Age Of The Tale? Rush To Edit? - The Return Of The King works (SPOILERS)

I am filled with a disdain for those who believe ROTK ought to receive "Best Picture" in any company... it does not deserve such. Indeed there is a palpable snobbery to anything sci-fi or fantasy in the land of theater which contributes to the snubbing of some of the greatest works of any time, but when pondering such for this tale one should not dispense them merely out of cause to redress some regrettable persistent balance. Accolades of that order ought to be reserved for those pieces which can be enjoyed unreservedly, which ROTK cannot be.
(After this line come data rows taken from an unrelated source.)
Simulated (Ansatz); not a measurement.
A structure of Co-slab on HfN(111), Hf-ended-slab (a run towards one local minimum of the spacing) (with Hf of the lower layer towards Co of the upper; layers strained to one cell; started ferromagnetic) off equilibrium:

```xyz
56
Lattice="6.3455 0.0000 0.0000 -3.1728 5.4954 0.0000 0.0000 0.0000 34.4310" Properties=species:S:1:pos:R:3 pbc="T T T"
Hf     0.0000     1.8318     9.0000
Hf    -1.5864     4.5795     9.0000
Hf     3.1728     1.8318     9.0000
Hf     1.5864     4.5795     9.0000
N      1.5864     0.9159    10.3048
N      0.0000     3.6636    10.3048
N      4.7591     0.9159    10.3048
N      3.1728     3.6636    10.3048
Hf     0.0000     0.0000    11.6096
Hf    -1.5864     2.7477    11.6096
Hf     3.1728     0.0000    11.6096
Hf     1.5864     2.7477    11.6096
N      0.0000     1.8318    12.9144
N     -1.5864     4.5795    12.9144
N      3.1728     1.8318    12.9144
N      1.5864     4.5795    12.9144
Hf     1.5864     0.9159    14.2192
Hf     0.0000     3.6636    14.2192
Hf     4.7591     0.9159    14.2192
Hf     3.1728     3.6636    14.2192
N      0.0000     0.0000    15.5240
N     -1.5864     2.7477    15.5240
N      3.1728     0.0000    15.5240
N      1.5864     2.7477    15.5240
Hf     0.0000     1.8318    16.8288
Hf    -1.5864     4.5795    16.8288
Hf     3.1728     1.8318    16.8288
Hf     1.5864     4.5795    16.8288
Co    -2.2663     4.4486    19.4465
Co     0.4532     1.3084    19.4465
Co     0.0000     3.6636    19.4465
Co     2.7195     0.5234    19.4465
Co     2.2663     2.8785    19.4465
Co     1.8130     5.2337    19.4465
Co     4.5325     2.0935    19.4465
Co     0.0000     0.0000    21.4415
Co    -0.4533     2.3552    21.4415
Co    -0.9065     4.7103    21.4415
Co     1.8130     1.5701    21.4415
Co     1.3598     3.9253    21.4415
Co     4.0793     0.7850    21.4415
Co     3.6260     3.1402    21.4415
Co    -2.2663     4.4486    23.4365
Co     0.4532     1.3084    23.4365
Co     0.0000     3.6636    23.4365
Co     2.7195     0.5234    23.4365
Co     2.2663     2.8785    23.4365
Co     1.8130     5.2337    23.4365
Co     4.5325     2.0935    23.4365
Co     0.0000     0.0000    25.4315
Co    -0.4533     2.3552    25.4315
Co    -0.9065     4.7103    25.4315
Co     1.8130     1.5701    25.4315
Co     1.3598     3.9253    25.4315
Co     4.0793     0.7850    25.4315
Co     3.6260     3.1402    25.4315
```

In the first movie we see grand battle scenes the likes of which had never before been shown. We see wonderfully choreographed fights between Orcs, Men, Hobbits, Wizards, and a Cave Troll - medieval versions of fine martial art accomplishments. The main characters all have important things to say, and those words often stick with us. Heroes & villains act in reasonable fashion to the prodding world about them. No plot line or story thread is left unresolved. And glimpses of epic battlefields are new to us - breathtaking vistas at the time never produced.

The Return Of The King, as great a film as it may be, is not like that. At times I wonder why the Custodian of Gondor Lord Denethor acts so nonsensically... it seems unreasonable; there are no trained events that explain his sudden descent into complete madness. We see a number of immense battle scenes, where numerous rushing figures hurtle towards other numerous rushing figures from the perspective of a moving 'grand scope' camera, and when they meet a furious intermingling occurs. There is little discernible actual *fighting*. We`ve seen this immense battle shot before, and in the culminatory chapter of the trilogy we expected more, at least at times. Perhaps one of the only memorable lines of dialogue in the entirety is Gimli`s absurdly humorous comment to Legolas after 'the great downing', "That still only counts as 1... ." As funny as it was, somehow this moviegoer thinks the most memorable quote from the climax of The Lord Of The Rings ("... the best of the trilogy..." ) should NOT be a joke. Perhaps an untrumpetted dearth in Tolkien`s original work? We are set up by the character of Gandalf for a Herculean defense of Minas Tirith and a climactic confrontation between the wizard and the Witch-King Of Angmar, and yet Gandalf does so very little you find yourself wondering where he went during the city`s defense scenes. Where IS Gandalf? The confrontation at the city`s gates, immortalized in art throughout our age since the creation of the books, does not happen. Likewise for Saruman, who played such a pivotal and *dramatic* role in the first two movies: the heroes - much to the utter surprise of this soul - actually achieve the base of Saruman`s tower, in which Saruman is supposedly trapped, and NEVER see him. Not a sniff. Saruman must have been too ashamed to come down from his room. Apparently the Saruman resolution filmed had some extremely powerful dialogue in it... ROTK could have used it. A waste of McKellan and Lee. A hole in continuity. Aragorn`s securing of the dead army seems a piecemeal snippet of movie that is inserted into the whole, something apart and unrelated to the story that suddenly gets drawn upon to solve a dilemma. Again, perhaps this is how Tolkien wrote things.

In any event, none of the above was evident in the first movie. ROTK was extremely enjoyable, but too many things seemed out of whack here. It felt like a movie at times rushed through editting - this said with certainty when compared to the tightness of the first movie.

I dislike passing such judgement over those who toil to deliver a thing as monumental as Tolkien`s trilogy, but judged by cinema sensibilities and by comparison to other classic epics (including this trilogy`s own originator) it is slightly less than. The Fellowship Of The Ring is the entry that still deserves to be recognized as a great achievement in theater, while its sequels stand proudly if not disappointingly in its shadows.